While anti-outsider sentiment seems to have intensified around the world, small groups in rural Manitoba have been eagerly opening their doors to newcomers.
Just under 100 Syrians now make their home in small towns and cities outside Winnipeg, thanks to work by volunteer groups and their offers of housing, furnishings, food, transportation, help finding jobs, and befriending these families so they start to feel at home.
Those 100 souls are a small fraction of the total 1,000 who arrived in Manitoba, and a mere drop in the bucket from the 30,000 brought here by the federal government in 2016.
Could the rural welcome be wider? New research done at the Rural Development Institute, at Brandon University, has looked at what’s needed to make that happen. In five case studies it has documented the experiences of groups sponsoring the refugee families.
Capacity to help
They wanted to learn more about the capacity in smaller communities to settle refugees, said Bill Ashton, RDI director.
The studies document many challenges and stressful situations, he said.
But there’s also been an outpouring of energy and commitment to bring these families here.
“There is phenomenal goodwill in rural communities to welcome newcomers and refugees alike,” he said. “There’s all sorts of ways the welcoming is happening. There was an enormous number of organizations making sure things were co-ordinated and organized and effectively communicated.”
The case studies were done in Boissevain and Killarney, Dauphin, Morden-Winkler-Altona-Carman, Portage la Prairie and Steinbach-Kleefeld, places where refugee families had either arrived or were due to arrive. Telephone interviews were done with members of active refugee sponsorship groups and supporting organizations.
The research did not seek the views of the newcomers or refugees themselves.
Each community tells a slightly different story about the experience, based on their particular population size, geography, culture and other factors, Ashton said.

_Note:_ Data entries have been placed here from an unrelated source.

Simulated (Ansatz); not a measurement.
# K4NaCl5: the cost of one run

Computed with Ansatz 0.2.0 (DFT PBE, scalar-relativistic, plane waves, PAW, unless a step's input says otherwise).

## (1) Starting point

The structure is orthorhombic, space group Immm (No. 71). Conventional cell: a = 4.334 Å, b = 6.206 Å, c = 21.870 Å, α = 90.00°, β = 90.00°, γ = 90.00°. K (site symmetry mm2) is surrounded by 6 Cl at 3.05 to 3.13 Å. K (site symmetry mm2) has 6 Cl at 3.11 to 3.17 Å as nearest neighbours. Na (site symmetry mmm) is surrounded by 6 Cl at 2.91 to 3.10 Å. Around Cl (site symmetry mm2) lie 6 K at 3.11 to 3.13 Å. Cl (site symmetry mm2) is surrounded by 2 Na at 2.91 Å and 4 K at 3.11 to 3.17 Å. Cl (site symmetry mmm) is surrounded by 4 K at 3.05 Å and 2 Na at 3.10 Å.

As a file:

Some areas report generally strong capacity to support newcomer settlement, thanks to an effort among an extensive volunteer network often co-ordinated by church-based sponsorship groups. Morden, Winkler and Altona settled 53 individuals in their respective communities. (Carman is still awaiting a family’s arrival).
But all regions also cited unique challenges as a rural destination for refugees, lacking interpreters to overcome language barriers, and teachers specialized in English language training. Lack of public transportation in rural areas was a major need, groups said, citing the dependency these families have on volunteer drivers, and the isolation they feel when they can’t get out anywhere.
These studies are RDI’s latest effort to delve into the settlement experience in rural Western Canada. In 2015 it did an inventory of settlement services available in 29 selected communities across all four western provinces and three territories, concluding that expanding these services would be good for rural Canada.
Voluntary groups are helping these families settle out of goodwill, but they also want new people to move to their towns because they know it’s good for their communities, Ashton said.
“They (newcomers) have a desire to work and their contributions to the labour force and the economy is often hugely important to rural areas,” he said. This research raises the issue of how we invest in the services to facilitate more arrivals, he added.
“One of the big issues is around core funding for some of these (settlement) agencies,” he said. “I think that’s now increasingly part of the conversation. We’re beginning to understand that Canadian prosperity is increasingly hinged on bringing immigrants and refugees not only into cities, but also to our rural areas as well.”
This research will help with supporting regional settlement service providers as they work to develop small centre strategies for newcomer integration and to engage other stakeholders on the challenges, added Manitoba Association of Newcomer Serving Organizations (MANSO) executive director Vicki Sinclair.
“It’s important for us to understand the strengths and gaps in our settlement capacity,” added Sinclair.
The RDI research was funded by Immigration, Refugees and Citizenship Canada (IRCC) through MANSO.
The full reports are available online on the Brandon University website.